An investment blog on Reddit offered a behind the scenes look at the inner workings of one particular IR (investor relations) company – that was a pump-and-dump shop. “Stock Jockey” states, “The “odds are stacked against you right from the beginning. In your efforts to do some research on a penny stock, you may find yourself reading some forums and thinking you are getting unbiased opinions. You are not!
IR companies often handle investor relations for a large number of small cap stocks. People usually don’t get to see what really goes on. In the back office of one particular IR company there was a large space dedicated to about ten desks that had a computer and 2 screens on each desk. There were ten young guys all tapping away on their keyboards.
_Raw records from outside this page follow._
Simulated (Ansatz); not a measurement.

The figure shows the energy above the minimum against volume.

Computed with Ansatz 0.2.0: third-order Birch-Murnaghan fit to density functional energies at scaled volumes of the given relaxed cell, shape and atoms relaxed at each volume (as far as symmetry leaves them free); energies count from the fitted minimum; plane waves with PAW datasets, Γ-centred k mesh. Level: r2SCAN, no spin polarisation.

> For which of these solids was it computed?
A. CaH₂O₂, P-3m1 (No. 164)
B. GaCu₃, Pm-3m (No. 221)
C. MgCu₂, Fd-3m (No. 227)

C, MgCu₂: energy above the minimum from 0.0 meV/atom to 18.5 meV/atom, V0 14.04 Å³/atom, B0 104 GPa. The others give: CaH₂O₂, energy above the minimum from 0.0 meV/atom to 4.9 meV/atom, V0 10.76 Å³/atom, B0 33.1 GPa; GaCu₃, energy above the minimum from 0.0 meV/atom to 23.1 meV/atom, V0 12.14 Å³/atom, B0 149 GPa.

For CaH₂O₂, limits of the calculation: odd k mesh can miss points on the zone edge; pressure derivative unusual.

Strolling over to the desks, it became apparent that these guys were on various stock forums, chatting away with each other!
it seemed that, each screen could have four browser windows, each browser window could potentially be a different alias on some chat board.
With ten of them in that room, they could easily be creating the illusion that some stock was getting a lot of chatter and excitement on some chat boards!
This is part of what IR firms do for companies. They charge tens of thousands of dollars per month for these kind of services.
If you are ever looking at some penny stock and you see 5,10 or 20 people all chatting up that stock, it is likely that those aliases are simply some promotion firm at work!
It is their job to create excitement and generate hype, it is all they do all day, every day.
I have even seen a tactic where one or two guys will pretend to be bearish on a stock and go on the attack, only to be “convinced” later on that the stock is actually very good and will rally soon. The tricks are endless and these guys pros and manipulating emotions
Be ever weary! These IR firms were often paid in tradable stock! I think there are regulations these days which have banned this practice, but there are loopholes to it.
Basically this meant that if you were the CEO of penny stock WXYZ and you wanted to hire this IR firm, you would not write them a cheque for $50,000/month, you sent them a bag full of your shares! If you stock was trading at 10c, this firm would get 500,000 free trading shares. This is a win/win for the penny stock and the IR firm (assuming they do their job).
For the penny stock it means you do not have to lay out any cash, you simply hand out stock which costs you nothing (penny stocks are notorious for increasing the authorized shares, ie dilution). For the IR firm it means that they can potentially make a lot more money than if they were simply paid in cash. Having 500,000 shares @10c means that if they could pump the stock up to 20c, they have basically made $50,000 more! This is why they would game the message boards and farm out the promotional activities to other promoters, to try maximize their gains.
Here again we have another potential reason why a stock can suddenly fall for no reason at all. If this IR firm’s CEO decided he wanted to buy a new Porsche this weekend, he could simply pick a random clients stock that he was no longer working for and dump all the shares he had in it. He does not care about the potential of the company and where the stock was going in six months from now, he simply wants to cash out.
Stock buyer beware, ask a lot of questions and read the fine print!